Synopsis of MaskGAN: Towards Diverse and Interactive Facial Image Manipulation
MaskGAN allows the end-user to edit a segmentation mask which is used as a condition to apply face style manipulations interactively. The Generator is trained to learn the mapping from segmentation masks to target manipulated face images. However, the manipulations are learned as traversing on the mask manifold instead of the pixel space, unlike CycleGAN or Pix2Pix GAN for example. This detour results in more diverse results. The objective function is modified to adapt to dual-editing consistency. MaskGAN is based on two components: Dense Mapping Network (DMN) and Editing Behavior Simulated Training (EBST). The authors have also contributed CelebAMask-HQ that consists of over 30,000 high-resolution face images and annotated masks dataset. In the following discussion, I shall break down the system into small components explaining the why and how of each one then I will stitch them together to construct the MaskGAN.
Mask Variational AutoEncoder
Variational AutoEncoder is the ancestor of Generative Adversarial networks with a rigorous mathematical foundation. The idea is to learn a latent space vector that consists of the mean and the variance of the latent space distribution. This results in a gaussian smooth and continuous latent space. And this can be utilized to obtain a smooth transition in the manifold between the source mask and the target mask. By learning the latent space of the masks, then it is possible to apply a smooth style transfer transition using the Adaptive Instance Normalization (AdaIN) equation. Having obtained a latent representation of the source and the target masks, then the decoder can be used to reconstruct new source and target masks. These are then used to generate two new face images of both source and target using a Pix2PixHD GAN as the backbone of the Dense Mapping Network (DMN).
Spatial Feature Transform
SFT-GAN introduced the notion of spatial-aware style information. The idea to fuse together two feature maps of both an input face image and the corresponding mask. The result is a pixel-wise and feature-wise transformation matrix that can be further utilized for style transfer. This is achieved using a Spatial Feature Transform (SFT) Layer. This functions by learning transformation parameters given the feature map of the mask. Then, applies the element-wise product on the feature map of the face image utilizing the transformation parameters obtained.
Dense Mapping Network
The Dense Mapping Network is a main component in MaskGAN. Given a segmentation mask, the network generates a face image. The backbone of the network is a Pix2PixHD Generator. Both the face image and the mask are encoded using a feature map extractor. Then, the feature maps are used as inputs to the SFT Layer. The spatial-aware style information is then used to generate style parameters using the Adaptive Instance Normalization (AdaIN) equation. AdaIN is applied to the affine parameters output by the SFT Layer and the Residual Blocks of the Generator. The Generator utilizes these spatial-aware style information to transition styles such as hairstyle, skin style, beards, eyebrows .. etc to the corresponding position in the target face image.

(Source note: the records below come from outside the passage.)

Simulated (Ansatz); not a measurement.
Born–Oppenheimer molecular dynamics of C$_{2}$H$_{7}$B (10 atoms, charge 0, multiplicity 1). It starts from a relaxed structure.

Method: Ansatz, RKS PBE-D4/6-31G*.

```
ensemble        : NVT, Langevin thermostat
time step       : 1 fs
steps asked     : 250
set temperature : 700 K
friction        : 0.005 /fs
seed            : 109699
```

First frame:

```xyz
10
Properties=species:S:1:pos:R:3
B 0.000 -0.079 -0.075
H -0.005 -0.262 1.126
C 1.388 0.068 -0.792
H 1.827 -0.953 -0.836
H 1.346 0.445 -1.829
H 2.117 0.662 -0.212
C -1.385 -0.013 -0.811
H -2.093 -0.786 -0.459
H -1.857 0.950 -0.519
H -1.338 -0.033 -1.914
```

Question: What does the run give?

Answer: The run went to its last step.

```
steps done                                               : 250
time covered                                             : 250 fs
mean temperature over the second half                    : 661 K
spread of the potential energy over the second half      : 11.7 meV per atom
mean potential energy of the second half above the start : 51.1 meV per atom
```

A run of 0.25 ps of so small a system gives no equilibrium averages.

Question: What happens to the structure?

Editing Behaviour Simulated Training
The first stage trains the DMN. The second stage utilizes the DMN as a component. The second stage involves Editing Behavior Simulated Training (EBST). EBST is a serial collection of modules that differ from the DMN in that it is designed to process two paths of mask-face image pairs. Hence, here is actually where the style transfer occurs. First, Mask VAE is applied to the input mask and results in two masks; one for the source and the other for the target. During inference, the end-user can modify the target mask interactively to control the transfer process. The masks are then fed to DMN to reconstruct two face images. There are two DMNs for this purpose working in parallel. Then, a blending network is used to merge them together. The merging is not a simple concatenation, but it is learned by the Alpha Blender Network. The result is the manipulated face image.